San Fran

The second image, the "painted ladies" on Alamo Square is gorgeous....seriously nice.
The first image needs a rotation to the right to correct the horizon, and I'd be tempted to clone out what appears to be an aircraft light on the right (under the bridge), and once again you'd have a real cracker there. I love San Francisco.
 
Thanks for the detailed feedback Ruth. The horizon could well be off, it's a pity you can't zoom in when using the angle line crop tool in Lightroom
 
The second image is gorgeous but I'd like a few more sky up top but that's me being really picky!
 
I know Richard , I felt the same as well when I took it. I was expecting to be using a wide angle lens to shoot the "painted ladies" so i didn't have much in my camera bag. But the scene was lost when I used a 10-20mm lens, a 50mm would have been ideal, but I didn't bring it. That left me with a 70-200 f2.8 - and it's the first time I've used it for this kind of shot. Overall pretty happy
 
TOTALY beautiful shots.
 
#2 a very nice shot, like the composition and colours but just wonderfully different :)
 
A very strong pair of images, number two is particularly strong, great composition and lovely exposure. A really great location captured very competently.
 
Both great but no2 really stands out for me a real contrast in lifestyles from a normal looking town style street to the huge city just behind
 
thanks for all the positive feedback. I've taken the comments about the straightening and airplane light trails on board and made those edits prior to making a print. Is there a neat way of cloning and repeating the top 10-30 pixels (10-30 x full horizontal row) of the second photo. I want to do this to allow some room for mounting, so that a mount won't chop off the top of the buildings
 
One of my favourite places, like them both but the second one is excellent!
 
Really like number 2, excellent image. Just a tad more sky at the top would make it even better!

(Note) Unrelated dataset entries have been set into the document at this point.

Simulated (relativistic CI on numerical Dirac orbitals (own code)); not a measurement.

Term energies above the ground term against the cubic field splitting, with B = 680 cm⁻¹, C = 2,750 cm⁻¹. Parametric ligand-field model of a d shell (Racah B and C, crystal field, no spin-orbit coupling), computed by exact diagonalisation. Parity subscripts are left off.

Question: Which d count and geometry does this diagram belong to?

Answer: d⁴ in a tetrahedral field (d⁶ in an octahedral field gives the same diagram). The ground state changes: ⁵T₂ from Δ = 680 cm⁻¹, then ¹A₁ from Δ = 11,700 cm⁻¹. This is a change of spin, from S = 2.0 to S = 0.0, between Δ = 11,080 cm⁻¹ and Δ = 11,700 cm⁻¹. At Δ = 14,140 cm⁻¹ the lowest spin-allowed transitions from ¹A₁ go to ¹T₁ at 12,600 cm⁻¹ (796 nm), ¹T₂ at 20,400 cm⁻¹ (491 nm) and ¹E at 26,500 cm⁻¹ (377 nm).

There is a way to do it in Photoshop, to do with extending the canvas size only at the top by anchoring it to the bottom of the image but I can't remember exactly off hand how to do it. I think it's next to the 'resize image', in the menu.
Sorry that was so garbled!
 
@bretagnez - thanks for the explaination re: photoshop - I only use Lightroom but it sounds like one of those times here that I could use Photoshop. I'm guessing even Photoshop Elements would be good enough for that? DO I finally have a reason to buy it :)
 
@bretagnez - thanks for the explaination re: photoshop - I only use Lightroom but it sounds like one of those times here that I could use Photoshop. I'm guessing even Photoshop Elements would be good enough for that? DO I finally have a reason to buy it :)

I use Photoshop Elements, and it works for me! :) I'd definitely recommend it, it's a pretty good deal. I've never felt I missed out not having the CS series Photoshop!

There may well be a way to do it in Lightroom also, I can have a quick look.

EDIT: I couldn't find anything, but if you Google it, or ask someone who is a little more familiar with Lightroom there might be a way. I only know how it works through Elements, unfortunately.